DC statehood is back on the nation’s agenda. With Democratic majorities in both houses of Congress, only a likely Senate filibuster stands in the way of adding a 51st star to the US flag. The response of DC’s Metropolitan Police to the January 6 insurrection at the Capitol, in which local officers came to the aid of a body that denies their city a vote, added to the District’s moral authority to demand full democratic rights. Immediately following the insurrection, Metro DC DSA reaffirmed its demand that the US government make DC statehood a priority. As this article from the April/May 1985 issue of the Washington Socialist shows, DSA’s advocacy of DC statehood goes back at least four decades. Rich Bruning, then a DC DSA activist now living in Baltimore, participated in the 1982 convention that drew up a constitution for the prospective state of “New Columbia” — a name since changed to “Washington, Douglass Commonwealth.” Will the current Congress and president end DC’s colonial status and grant full citizenship to the more than 700,000 residents of the nation’s capital?
-- Bill Mosley
from the 1985 April/May editions of the Washington Socialist
by Rich Bruning
Statehood for the District of Columbia, languishing as a political issue since the passage of the New Columbia Constitution in November 1982, should soon burst to the forefront of District politics. It is vital that DSAers know the issues and vigorously support the movement.

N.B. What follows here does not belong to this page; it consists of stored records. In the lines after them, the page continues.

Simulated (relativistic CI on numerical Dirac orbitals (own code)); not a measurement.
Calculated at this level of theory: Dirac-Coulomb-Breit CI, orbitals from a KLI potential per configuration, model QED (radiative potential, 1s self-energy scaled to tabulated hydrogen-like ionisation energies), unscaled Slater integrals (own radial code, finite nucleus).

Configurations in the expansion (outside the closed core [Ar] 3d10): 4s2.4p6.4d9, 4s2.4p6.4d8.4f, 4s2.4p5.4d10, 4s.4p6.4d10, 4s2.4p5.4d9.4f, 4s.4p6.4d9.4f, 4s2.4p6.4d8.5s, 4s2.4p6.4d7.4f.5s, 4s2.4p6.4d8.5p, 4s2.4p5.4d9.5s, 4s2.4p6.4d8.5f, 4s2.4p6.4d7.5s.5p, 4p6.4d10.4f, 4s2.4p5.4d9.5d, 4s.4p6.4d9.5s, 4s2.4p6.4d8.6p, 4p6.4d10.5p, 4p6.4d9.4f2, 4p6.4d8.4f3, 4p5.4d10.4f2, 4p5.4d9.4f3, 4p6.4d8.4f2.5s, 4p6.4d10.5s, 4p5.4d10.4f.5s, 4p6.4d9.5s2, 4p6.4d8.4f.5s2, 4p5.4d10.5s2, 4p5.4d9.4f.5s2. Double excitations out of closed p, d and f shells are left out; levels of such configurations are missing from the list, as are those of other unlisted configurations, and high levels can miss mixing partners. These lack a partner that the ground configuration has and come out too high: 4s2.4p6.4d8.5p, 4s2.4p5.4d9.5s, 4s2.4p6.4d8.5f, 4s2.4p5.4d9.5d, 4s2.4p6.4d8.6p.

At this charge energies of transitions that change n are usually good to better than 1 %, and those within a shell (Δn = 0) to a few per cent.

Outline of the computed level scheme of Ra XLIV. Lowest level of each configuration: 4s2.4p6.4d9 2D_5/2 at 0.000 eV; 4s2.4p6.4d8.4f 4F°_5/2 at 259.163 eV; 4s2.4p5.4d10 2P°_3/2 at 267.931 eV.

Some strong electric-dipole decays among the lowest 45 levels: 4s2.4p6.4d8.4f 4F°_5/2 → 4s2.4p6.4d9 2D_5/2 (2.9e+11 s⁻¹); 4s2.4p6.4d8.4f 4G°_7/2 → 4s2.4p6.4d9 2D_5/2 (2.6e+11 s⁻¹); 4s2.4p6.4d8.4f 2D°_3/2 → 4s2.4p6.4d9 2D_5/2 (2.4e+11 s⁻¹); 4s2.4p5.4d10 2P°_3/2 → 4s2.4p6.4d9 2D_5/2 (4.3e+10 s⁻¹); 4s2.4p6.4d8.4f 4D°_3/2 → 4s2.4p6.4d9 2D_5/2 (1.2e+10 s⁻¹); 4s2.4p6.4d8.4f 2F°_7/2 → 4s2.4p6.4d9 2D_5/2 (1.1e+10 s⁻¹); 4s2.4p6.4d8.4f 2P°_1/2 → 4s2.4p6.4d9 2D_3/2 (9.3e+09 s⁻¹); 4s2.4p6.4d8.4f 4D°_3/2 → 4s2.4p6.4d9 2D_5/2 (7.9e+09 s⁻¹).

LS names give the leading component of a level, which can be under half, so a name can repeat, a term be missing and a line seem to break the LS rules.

Statehood has recently picked up the powerful support of new allies, particularly DC Delegate Walter Fauntroy. At the same time, the DC Voting Rights Amendment, often perceived as opposed to statehood, has almost reached its ratification expiration date. In the 50 states, the opposition to the Amendment, which would grant voting senators and a representative to DC, has been significantly racist and conservative. While unspoken, the fear of having two liberal blacks in the Senate has raised the blood pressure in many a legislature.
Though the opposition to statehood will be similar, it will be no worse. Indeed, while the Amendment required a two-thirds vote of both Senate and House, and three-fourths of the states, statehood requires only a majority vote of Congress and the signature of the president. And the Statehood movement, which began in the early 1970s, believes that only statehood will guarantee District residents full citizenship, including congressional representation and control over local legislation, the courts and appropriations.
In 1982, the Statehood Constitutional Convention drafted, and District voters narrowly approved, a constitution for the State of New Columbia. Five of the 45 Statehood delegates were DSA members.
Progressive provisions in the constitution included strong equal protective action, equal pay for equal work and equal pay for comparable work, and limits on utility rates.
Two sections, however, engendered strong opposition. Section 20 of Article I said everyone “had the right to employment, or if unable to work, an income sufficient to meet basic human needs.” Secondly, the “right to strike” for public employees was promulgated and could be abridged only under narrow circumstances. Opposition to these provisions, combined with other criticisms of the Bill of Rights, almost resulted in the document’s rejection.
During the ratification debate, many constitutional proponents assured the voters that the constitution would be amended.
The ratified constitution was transmitted to Congress where it has remained under the aegis of the House District Committee on which Fauntroy serves. After the committee held brief hearings for congressional comments, Fauntroy and Senator Kennedy introduced statehood bills in the House and Senate in both the 98th and 99th Congress.
Meanwhile, Delegate Fauntroy convened the Statehood Partnership, a group of District officials, congressional staffers, Statehood delegates and organizational representatives with the intent of deciding what changes should be recommended in the constitution to help ensure its passage by Congress. A smaller group, the Statehood Task Force, has been working on proposed changes for months.
The Task Force, which will probably report in March, will almost surely recommend deletion of the “jobs or income” section, limit the right of government employees to strike to those “non-essential” jobs and change parts of the Bill of Rights.
These changes, if approved by the Partnership, would provide a framework for changing the constitution. The House District Committee would probably hold hearings and invite comments from city officials. District officials could then take these changes, tacitly approved by Congress, to public hearings and offer amendments to public referendum. Whatever changes that passed would be incorporated into the pending document.
Additionally, the DC Voting Rights Amendment, which would give the District voting senators and representatives, faces a ratification deadline of August 22, 1985. Less than half of the necessary 38 states have ratified the amendment.
Amendment proponents are already examining their options. Some groups may press for reintroduction. Others will likely oppose this and shift to statehood. The most obvious realignment appears to be Delegate Fauntroy who masterminded the passage of the amendment through Congress. He may or may not oppose reintroduction, but his emphasis has clearly shifted to statehood.
After years in the political wilderness, statehood for DC may be an idea whose time is almost here. Even if statehood is years away, it is both inevitable and right and DSAers must be ready to join its advocates.